I do not collect the bits of knowledge I have in a ball to place on the rim of my hat for the world to look at it and admire. I do not consider myself an intellect, but I can keep up with your conversation. I've lost the haughty wholesomeness of my youth. I do not profess to be any sort of great reader. I know the classics, and I suffered through Chinua Achebe's
Things Fall Apart, the imagery often bringing the burn of bile to the back of my throat. I no longer read things that I think I should read, things that I hope people will witness me reading. I no longer read to impress. I read for me.

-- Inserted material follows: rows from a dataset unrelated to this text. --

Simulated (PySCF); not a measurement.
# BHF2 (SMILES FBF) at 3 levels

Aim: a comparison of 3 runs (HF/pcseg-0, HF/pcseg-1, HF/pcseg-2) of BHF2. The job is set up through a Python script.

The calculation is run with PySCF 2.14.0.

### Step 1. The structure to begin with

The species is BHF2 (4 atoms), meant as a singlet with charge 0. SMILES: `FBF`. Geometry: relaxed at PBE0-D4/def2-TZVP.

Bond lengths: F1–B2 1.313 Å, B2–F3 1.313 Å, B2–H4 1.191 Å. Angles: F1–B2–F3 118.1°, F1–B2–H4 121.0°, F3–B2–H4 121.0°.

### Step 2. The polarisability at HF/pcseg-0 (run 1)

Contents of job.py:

I love bookstores, LOVE THEM. I have ever since I stopped finding my next read on a bestsellers list or sample syllabus. I no longer know if an author is known or unknown, if they've won praise or scorn...I find everything I label "worthwhile" in the opening pages and in my reaction to the flow of words and the canvas they color. It was with this mind that I picked up Diane Setterfield's
The Thirteenth Tale some months ago. It lie haphazardly on a crumbling mountain of misplaced books as the holiday shopping season revealed its base barbarity.
Tired and chilled, I loitered for awhile in the lower level of Borders while Nick sought to find a book for his father. Eventually, knowing how it was when Nick wanted to browse, I walked over to the sad heap on the table, disappointed that people should be so rude, so lazy. I let my fingers glide over the embossed dust jackets on the hardback novels when one in particular caught my eye. I read the first several pages right there in the middle of the crowded floor, people barging through linked hands and intimate closeness to beeline toward their section. (I'm not a fan of holiday shoppers, if you haven't picked up on that yet.)
I'm not a fan of crowds in general, really. Maybe it's my height or small voice, or maybe it is a remnant of a movie theater rush I had the misfortune of enduring, and I thought the surround of tall people were going to smother me. I couldn't see anything but shirted backs, my air was stale and I was afraid. I tend to skirt the outside of groups and do my very best to melt into the wall. Not that day though, no. I was engrossed. I bought the book and beneath the coffee table it sat for a pitifully long spell while I forgot its very existence. Until last week.
And then the hunger was there again, the desire to consume all of it at once and then over and over again until you are replete with it. It is a story within a story, and several stories within that story, and if you like stories, chances are you'll like this story...because it has lots of stories.
Story. (Felt I needed that last one for good measure.)
I cannot remember ever a time when I have been so hard on a book. The binding is gruesome and the jacket torn at the folds...it is telling of my appetency. I devoured it. Everybody has a story, everybody...and they thrive under the guise of the ordinary and the mundane. In a fashion we all don to one degree or another, the protagonist tells fanciful tales to avoid her own story. We live lives one way to lie to ourselves, or to have people believe in our façade, the "us" we've built. We do it to protect this vulnerable strand of truth that lie tender and unsullied by the opinions of others. Why do we hide?
We need to keep something for ourselves, something that nobody else knows...it's how we define ourselves and how we communicate with the voice in our head that rouses us to speak in the middle of the night...but choose wisely. Don't let it be your undoing. Don't let it haunt you. It's good to free the hurt, voice the pain. You prove nothing in hardening and everything in remaining soft throughout the journey.
My airy thoughts aside, this is a worthwhile read. Engaging, dark, intriguing, and a tale sewn from a strewn reality.